An Albany County Court judge Monday turned down a motion to dismiss a corruption case against State Sen. Robert Ortt, R-North Tonawanda, on a claim that he was improperly denied a chance to speak before an Albany County grand jury on March 23.
In his decision, Judge Peter A. Lynch noted that Ortt had declined to give a statement in advance of questioning in front of the jury and that it was proper to turn down his request to address the jury after he was questioned.
Lynch wrote that the law concerning grand jury testimony “does not grant the right to a second opportunity to give further testimony, following the completion of the people’s examination. From a strategic view, a defendant may seek an advantage to give a statement following examination, for he would first have the benefit of knowing all of the questions before he gives a statement. A defendant’s strategic decisions do not, however, govern grand jury proceedings.”
Reached by phone Monday following the ruling, Stephen R. Coffey, Ortt’s Albany defense attorney, said he had no comment on the decision but indicated that he thought Ortt would be exonerated.
Ortt had sought to give additional testimony after he was questioned about payments from the Niagara County Republican Committee to his wife, Meghan.
The jury, which is probing election law violations in Niagara County, indicted Ortt in a case that also involves former State Sen. George D. Maziarz.
In filing the motion to dismiss the case, Coffey said that while Ortt is charged with filing a false campaign finance report, he was denied the chance to explain that he was not responsible for any filings by the county GOP committee.
“Sen. Ortt ... was never shown any forms, documents or filings he was eventually accused of offering," Coffey said at the time.

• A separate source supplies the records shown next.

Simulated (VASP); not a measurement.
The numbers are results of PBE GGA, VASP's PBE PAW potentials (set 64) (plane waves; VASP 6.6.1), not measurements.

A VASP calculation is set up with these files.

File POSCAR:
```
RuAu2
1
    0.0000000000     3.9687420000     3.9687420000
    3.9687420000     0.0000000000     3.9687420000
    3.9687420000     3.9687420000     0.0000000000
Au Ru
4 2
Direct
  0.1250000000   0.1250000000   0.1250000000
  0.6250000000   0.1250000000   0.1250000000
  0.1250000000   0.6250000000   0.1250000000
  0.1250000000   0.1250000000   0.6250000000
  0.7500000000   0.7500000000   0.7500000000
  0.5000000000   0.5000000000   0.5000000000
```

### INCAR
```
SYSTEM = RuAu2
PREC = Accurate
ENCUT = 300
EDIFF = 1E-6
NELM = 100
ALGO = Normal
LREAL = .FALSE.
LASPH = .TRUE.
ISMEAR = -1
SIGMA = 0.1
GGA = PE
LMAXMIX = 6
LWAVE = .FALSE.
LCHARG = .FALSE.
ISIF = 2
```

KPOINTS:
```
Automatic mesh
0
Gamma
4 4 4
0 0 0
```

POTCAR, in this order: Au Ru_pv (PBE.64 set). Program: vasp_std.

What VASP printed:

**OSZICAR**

Maziarz has been charged by State Attorney General Eric T. Schneiderman with allegedly diverting money from his campaign fund to a former Senate staffer he wanted to retain as a campaign aide after the staffer resigned amid charges of sexual harassment.
The attorney general claims that the money was listed as payments to “pass-through entities” instead of the staff member, which is a violation of state law.